Monday, September 27, 2010


“I paint self-portraits because … I am the person I know best.”
- Frida Kahlo

In the post modern world, where photography has taken the place of painting as a record keeper of visual imagery and feeling states, Photoshop has usurped the need to invest hours creating a likeness of oneself when, with the touch of a key, bring into existence watercolor paintings, post impressionistic portraits, and images evoking space and time. I can fashion myself in the style of Chuck Close, Andy Warhol, Georges Seurat, the Gorilla Girls, and so on.

This insight has had the effect of expanding the definition of what actually constitutes a self-portrait. and begs the question, aren’t all artistic creations expressions of some aspect of self and therefore, in part or in essence, self-portraits?

(right: Self-Portrait in the Wilderness, mixed media, 2009)

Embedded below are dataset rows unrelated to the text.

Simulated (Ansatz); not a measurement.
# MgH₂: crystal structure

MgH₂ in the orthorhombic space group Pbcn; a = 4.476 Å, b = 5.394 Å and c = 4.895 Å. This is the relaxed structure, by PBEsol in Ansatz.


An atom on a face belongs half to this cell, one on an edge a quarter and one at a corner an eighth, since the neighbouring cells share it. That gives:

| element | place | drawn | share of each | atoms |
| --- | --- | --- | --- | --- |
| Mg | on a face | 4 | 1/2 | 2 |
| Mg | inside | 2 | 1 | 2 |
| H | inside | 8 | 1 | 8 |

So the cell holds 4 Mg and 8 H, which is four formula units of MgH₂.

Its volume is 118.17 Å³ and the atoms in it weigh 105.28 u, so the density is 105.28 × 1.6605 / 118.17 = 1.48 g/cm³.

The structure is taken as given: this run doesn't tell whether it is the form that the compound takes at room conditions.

This self portrait reflects the difficulty experienced during my son’s transition into young adulthood. The conflict finds expression in the form of the masculine archetype of a bull, which I attempt unsuccessfully, to contain. The image came to me in a dream: I stood on a bridge that needed to crossed alone. The bull, too heavy to hold, had to be let go in order for the next leg of our journeys to begin. The scene is placed in a temple; a sacred place of transformation.